The context for the deepening brawl between China, Rio Tinto and Australia has been illustrated with news that China’s iron ore import boom shows no signs of easing.
Figures released over the weekend showed that imports hit a near record 55.3 million tonnes in June.
Figures from the country’s Customs Bureau revealed a 3.4% rise to 55.3 million tonnes, the second highest amount ever after April’s 57 million tonnes.
For the first six months, iron ore imports rose 29% to 297.2 million tonnes from the first half of 2008. At this rate 2009 iron ore imports will top 600 million tonnes and crude steel output will be more than 550 million tonnes.
China’s crude steel output reached 45.39 million tonnes last month, down 2.3% lower from the 46.46 million tonnes produced in May, which was the highest for 11 months. The annual rate of output implied from the monthly figure was 552.2 million tonnes, more than 10% above 2008’s output of 500 million tonnes.
June’s figure was 1% less than the record 46.94 million tons set June, 2008.
China’s steel exports remain lower, with production being switched into the domestic market. Demand is rising from railway construction, infrastructure and the surging car sector where sales were up 48% in June from the 47% rise in May.
China’s exports fell again in June, but the fall was down on what it has been in preceding months.
Exports were off 21.4% in June from June 2008, the state-run Xinhua News Agency reported. That’s better than the 26.4% fall in May and up 7.5% from the same month.
Imports dropped 13.2% after a 25.2 percent fall in May. The figures suggest a June trade surplus of $US8.25 billion, the smallest in two years, excluding the first two months of each year, when the Chinese New Year holidays causes distortions.

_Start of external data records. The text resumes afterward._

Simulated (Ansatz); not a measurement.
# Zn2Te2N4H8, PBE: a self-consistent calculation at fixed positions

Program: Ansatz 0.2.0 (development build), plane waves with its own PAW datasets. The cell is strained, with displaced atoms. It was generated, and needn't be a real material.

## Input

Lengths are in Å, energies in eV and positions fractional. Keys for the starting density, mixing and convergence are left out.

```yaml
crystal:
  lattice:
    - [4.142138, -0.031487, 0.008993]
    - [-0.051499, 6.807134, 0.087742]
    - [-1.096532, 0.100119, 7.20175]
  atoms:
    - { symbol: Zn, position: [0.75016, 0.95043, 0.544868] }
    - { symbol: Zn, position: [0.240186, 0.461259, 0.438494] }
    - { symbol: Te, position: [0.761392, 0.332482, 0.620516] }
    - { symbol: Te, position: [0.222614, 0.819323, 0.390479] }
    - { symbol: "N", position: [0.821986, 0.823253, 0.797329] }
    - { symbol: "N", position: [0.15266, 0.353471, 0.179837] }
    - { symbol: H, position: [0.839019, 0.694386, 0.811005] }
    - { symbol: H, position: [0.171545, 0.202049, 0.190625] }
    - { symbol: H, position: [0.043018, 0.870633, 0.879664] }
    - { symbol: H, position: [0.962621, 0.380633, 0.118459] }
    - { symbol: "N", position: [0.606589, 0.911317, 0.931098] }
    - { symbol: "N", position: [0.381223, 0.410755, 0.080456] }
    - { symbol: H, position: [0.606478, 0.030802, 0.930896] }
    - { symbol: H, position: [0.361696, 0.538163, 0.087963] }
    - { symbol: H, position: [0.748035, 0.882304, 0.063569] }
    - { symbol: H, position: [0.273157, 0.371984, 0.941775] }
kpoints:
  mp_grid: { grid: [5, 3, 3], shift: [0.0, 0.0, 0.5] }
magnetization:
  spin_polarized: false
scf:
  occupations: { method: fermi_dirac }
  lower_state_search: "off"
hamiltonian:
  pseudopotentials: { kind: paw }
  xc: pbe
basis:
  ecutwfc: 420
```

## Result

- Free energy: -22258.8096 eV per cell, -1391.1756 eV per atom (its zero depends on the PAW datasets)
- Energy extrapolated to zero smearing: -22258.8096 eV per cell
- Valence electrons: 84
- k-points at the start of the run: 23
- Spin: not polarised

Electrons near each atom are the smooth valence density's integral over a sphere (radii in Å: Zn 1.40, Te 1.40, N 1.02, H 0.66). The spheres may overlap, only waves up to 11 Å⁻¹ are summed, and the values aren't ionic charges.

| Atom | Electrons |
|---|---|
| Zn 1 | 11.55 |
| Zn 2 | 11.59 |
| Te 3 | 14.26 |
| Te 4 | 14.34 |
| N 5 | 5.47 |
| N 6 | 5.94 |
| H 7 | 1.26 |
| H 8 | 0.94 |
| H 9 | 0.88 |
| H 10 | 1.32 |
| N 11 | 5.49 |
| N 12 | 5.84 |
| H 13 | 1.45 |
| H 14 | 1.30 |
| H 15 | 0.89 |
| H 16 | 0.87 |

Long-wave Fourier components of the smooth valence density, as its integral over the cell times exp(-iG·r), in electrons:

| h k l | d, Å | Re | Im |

The export figures will help support the confident assertion from China’s State Information Centre (SIC) late last week that the economy will meet the targeted growth rate of 8% this year. The report said imports were predicted to shrink 16% and exports by 17.5% in 2009 compared with last year. The annual trade surplus would reach US$220 billion, down from US$295.5 billion in 2008.
China’s gross domestic product (GDP) growth was 9% in the third quarter last year, then slumped to 6.8% in the fourth quarter and to 6.1% in the first quarter this year. It is due to release its second-quarter GDP data on Thursday.